Target Corp. (NYSE: TGT) took a realistic step back and cut their expected annual profit as they continue to deal with the costs that amounted over the holiday-season data breach months ago.
The company is hopeful that, by offering more discounts, they will be able to attract a wider array of potential customers as well as reassuring customers that the massive data breach is now a resolved issue.
As a result of the incident, Target announced on Wednesday that its second-quarter earnings dropped nearly 62 percent, which was extremely close to their estimate earlier this month.
The third-largest US retailer was excited to report that sales and customer traffic have been on the rise for six weeks in a row. Much of this can be attributed to the back-to-school shopping that is currently happening.
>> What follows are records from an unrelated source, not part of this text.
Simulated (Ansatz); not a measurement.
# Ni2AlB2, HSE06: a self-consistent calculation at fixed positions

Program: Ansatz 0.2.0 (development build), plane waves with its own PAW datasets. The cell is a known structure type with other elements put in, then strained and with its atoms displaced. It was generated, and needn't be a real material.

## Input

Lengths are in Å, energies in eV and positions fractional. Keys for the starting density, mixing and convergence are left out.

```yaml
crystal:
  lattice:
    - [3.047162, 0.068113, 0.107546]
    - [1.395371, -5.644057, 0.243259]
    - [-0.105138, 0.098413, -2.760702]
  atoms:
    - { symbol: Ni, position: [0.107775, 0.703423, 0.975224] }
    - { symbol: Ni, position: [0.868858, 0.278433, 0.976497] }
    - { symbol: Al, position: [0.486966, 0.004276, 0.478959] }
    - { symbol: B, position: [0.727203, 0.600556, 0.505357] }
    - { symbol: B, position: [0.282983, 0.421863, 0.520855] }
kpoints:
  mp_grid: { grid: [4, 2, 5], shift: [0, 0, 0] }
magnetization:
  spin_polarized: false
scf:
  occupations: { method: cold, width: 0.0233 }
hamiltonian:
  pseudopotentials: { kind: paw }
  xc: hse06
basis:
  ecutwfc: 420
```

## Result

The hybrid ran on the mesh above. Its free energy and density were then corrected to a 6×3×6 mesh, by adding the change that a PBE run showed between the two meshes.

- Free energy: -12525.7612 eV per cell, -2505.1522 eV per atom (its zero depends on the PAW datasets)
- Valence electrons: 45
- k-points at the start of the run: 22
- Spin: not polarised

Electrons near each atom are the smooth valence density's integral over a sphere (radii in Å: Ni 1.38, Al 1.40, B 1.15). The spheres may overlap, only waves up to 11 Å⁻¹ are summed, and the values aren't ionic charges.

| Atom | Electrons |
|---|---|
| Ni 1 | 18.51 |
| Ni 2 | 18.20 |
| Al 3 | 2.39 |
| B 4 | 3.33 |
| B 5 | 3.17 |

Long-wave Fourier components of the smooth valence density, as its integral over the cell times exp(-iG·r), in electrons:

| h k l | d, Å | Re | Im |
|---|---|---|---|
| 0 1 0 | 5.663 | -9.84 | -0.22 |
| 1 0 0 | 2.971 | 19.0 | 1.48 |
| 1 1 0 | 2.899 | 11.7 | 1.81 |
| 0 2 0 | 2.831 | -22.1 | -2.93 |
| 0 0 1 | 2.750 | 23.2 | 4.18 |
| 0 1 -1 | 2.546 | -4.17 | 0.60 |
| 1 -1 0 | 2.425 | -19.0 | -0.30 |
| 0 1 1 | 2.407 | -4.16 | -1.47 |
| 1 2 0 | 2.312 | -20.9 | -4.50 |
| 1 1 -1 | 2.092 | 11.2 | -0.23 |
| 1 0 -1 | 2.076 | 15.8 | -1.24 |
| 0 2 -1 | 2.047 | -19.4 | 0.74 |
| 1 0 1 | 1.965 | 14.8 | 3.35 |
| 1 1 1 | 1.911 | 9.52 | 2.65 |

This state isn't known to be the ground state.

Before this period of growth, customer traffic had fallen nine straight quarters, but with a significant improvement from 2.3 percent in the first quarter to 1.3 percent in the second quarter. Same-store sales have been stagnant in the past six quarters.
A few weeks ago, Target named PepsiCo (NYSE: PEP) executive Brian Cornell as the retailer’s new CEO with the hopes of turning a new leaf and moving forward alongside the American customers.
In the following months, Target is looking to complete its $100 million plan to use chip-based credit technology in all of its stores. The large US retailer is hopeful this increase in security and technology will prevent the chance of any future data breaches.